New York City
March 2003

Elizabeth Sciabarra: Chief Executive for New Schools Development
by Joan Baum, Ph.D.

If Elizabeth Sciabarra is stepping smartly up to the plate in her new position as Chief Executive for New Schools Development in the restructured Department of Education, the reason is obvious after just a few minutes’ conversation. She brings to the job a rich intelligence informed by both art and science, and a confidence and enthusiasm that suggest she expects to hit only home runs. Elizabeth Sciabarrais also an administrative pro, with a celebrated track record as an educator, indicating that she knows how to work and play well with others, as they used to say on report cards of old. Significantly, the play includes an unusual creative turn that epitomizes her educational outlook. Sciabarra began her career as an educator at Brooklyn Technical High School, where she taught English, became an Assistant Principal, and later, the principal of New Dorp High School. More recently, she became part of Rose DePinto’s team, at the district and central levels, first as Deputy Superintendent, and then Superintendent. From her early days as teacher up until two years ago, she coached competitive dance teams that over the years have garnered over 100 regional and national awards. Dance? What has that to do with creating and transforming the city’s high schools or with professional development and administrative restructuring? The answer is, everything.

Her parents enjoyed ballroom dancing, and music, says Elizabeth Sciabarra, has always been in her family, but what nature provided, so to speak, creative imagination nurtured, and soon, jazz, novelty dance, hip hop, high-kick and military-type dance drills became for her a way to enhance the education of young people. As she saw, dance routines and props designed to convey a theme, required rigorous training and demonstrated the interconnectedness of learning. She’s never been a linear thinker, she notes, preferring broad-spectrum considerations that take into account the mutual reinforcement of the arts and sciences, and in the larger world, the collaborative approach of schools working with regional and central offices, teams of educators, local communities, and funding constituencies. And so, when Elizabeth Sciabarra talks about “theme schools,” she means theme-based. A performing arts theme school, for example, is understood not as having a narrowly defined career-track curriculum but as offering an integrated academic program, informed by the performing arts. The idea is that students who choose this theme school will find their interests reflected in all their studies.
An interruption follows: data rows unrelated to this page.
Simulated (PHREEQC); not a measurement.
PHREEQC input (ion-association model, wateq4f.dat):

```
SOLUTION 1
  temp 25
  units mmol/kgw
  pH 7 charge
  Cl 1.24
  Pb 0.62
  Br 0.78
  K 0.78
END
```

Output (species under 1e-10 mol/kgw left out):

The words “rigorous” and “challenging” come up often in Elizabeth Sciabarra’s descriptions of her role at Tweed central, where she is continuing her work on transforming and creating schools. Under the new education administration, “regents curricula” is a given since all high schools are standards-driven. In addition, The New Century High School Initiative, fueled by Foundation money—Gates, Open Society and Carnegie—has required new high schools to link with community based organizations, colleges, professional schools, and/or industry, to create a smaller learning community model with a lead partner. The Chief Executive is both excited and energized by the speed at which new schools are being established. Last September, for instance, under the New Century Initiative, 28 new high schools were opened, the majority in the Bronx. September 2003 will see additional New Century High Schools, in the Bronx and Brooklyn with many new schools of various configurations opening in the next five years. A new school does not necessarily mean a new building, as long as the central idea of creating autonomous space is realized. So there might indeed be 2-3 separate theme schools housed in one facility. The existing school, with appropriate resources and support will be transitioned out, along with their rigid 45-minute periods, and the new schools will be provided with support and creative opportunity, so that the themes, whether in the humanities or sciences or more career-related areas, will not be subject to artificial time constraints.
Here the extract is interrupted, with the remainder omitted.